|Showing off our stomp rockets prior to launch|
Maker Camp started today and so my daughters (ages 6 and 10) participated with me as we built stomp rockets. It was educational and a lot of fun on a hot summer day. Two thumbs up from both girls and we'll probably check out future projects in the summer.
Participating in Maker Camp is pretty easy. It is online, free and something new every weekday for six weeks. The theme for Week 1 is "Makers in Motion". Friday of each week they have a special virtual field trip and in week 1 it is an inside look at how they make Google Treks and they state in their teaser that they will demonstrate how to make photospheres of your own neighborhood - something that I have been doing a lot of this summer with my Nexus 7 tablet.
|Building our stomp rockets for Maker Camp|
The first thing I did today was check out the Maker Camp website. I looked up the project for the day, which happened to be making a stomp rocket. (There is also a more advanced each project each day if you want to kick it up a notch!) I look looked up the supply list to see what we would need. We are currently out of town on vacation so most of the stuff I probably could have rounded up at our house but since I didn't want to tear apart my inlaws' house looking for items I did go out a buy a couple at the hardware store. Today's project basically required some type of rubber or plastic tubing, paper, tape and empty milk jug (a lot of people were also using empty two liter soda bottles).

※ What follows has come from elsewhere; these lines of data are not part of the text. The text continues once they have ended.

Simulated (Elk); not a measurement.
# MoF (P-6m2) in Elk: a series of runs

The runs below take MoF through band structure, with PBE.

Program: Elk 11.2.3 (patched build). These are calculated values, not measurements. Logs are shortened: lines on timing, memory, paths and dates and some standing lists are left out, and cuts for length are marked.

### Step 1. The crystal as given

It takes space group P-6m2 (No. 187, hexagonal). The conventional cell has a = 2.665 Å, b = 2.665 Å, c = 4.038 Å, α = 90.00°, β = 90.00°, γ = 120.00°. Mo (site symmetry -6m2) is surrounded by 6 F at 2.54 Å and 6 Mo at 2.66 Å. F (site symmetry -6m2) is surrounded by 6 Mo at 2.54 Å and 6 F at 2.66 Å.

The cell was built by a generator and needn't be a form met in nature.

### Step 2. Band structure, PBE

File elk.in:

Each day during Maker Camp they have a live Google Hangout to go with the project of the day. Today since the topic was rockets they had a live chat with Buzz Aldrin. We didn't see it live but did watch it YouTube about an hour after it was live. We watched it while we ate lunch. It was great because we were able to tell the girls a little bit about how the United States put men on the moon.
After we watched the hangout we looked at the instructions on the Maker Camp page to build the stomp rocket and then made some modifications based on the materials we had on hand. Let me just take a second here to say how important the ability to adapt is to the maker movement. We didn't have exactly the same materials as they listed on the Maker Camp site and that was great because I was able to discuss with my daughters about what we could substitute. When I looked at the Maker Camp Google+ page later in the day it was full of pictures of things that people did to modify the stated design. This is such an important skill that students learn from the maker movement in general - adapt and modify as needed. Life is not a kit with all the required parts included.
We built our rockets and talked about how they would fly, why we should add fins, how we could make it more durable and still not make it too heavy, etc. While we were building we had some great ideas about flight and rockets.
|Building a stomp rocket for Maker Camp|
I would consider the first day of Maker Camp a success for our family and we will probably check in again to do another project. Thanks to Google and Make Magazine for hosting such a great activity.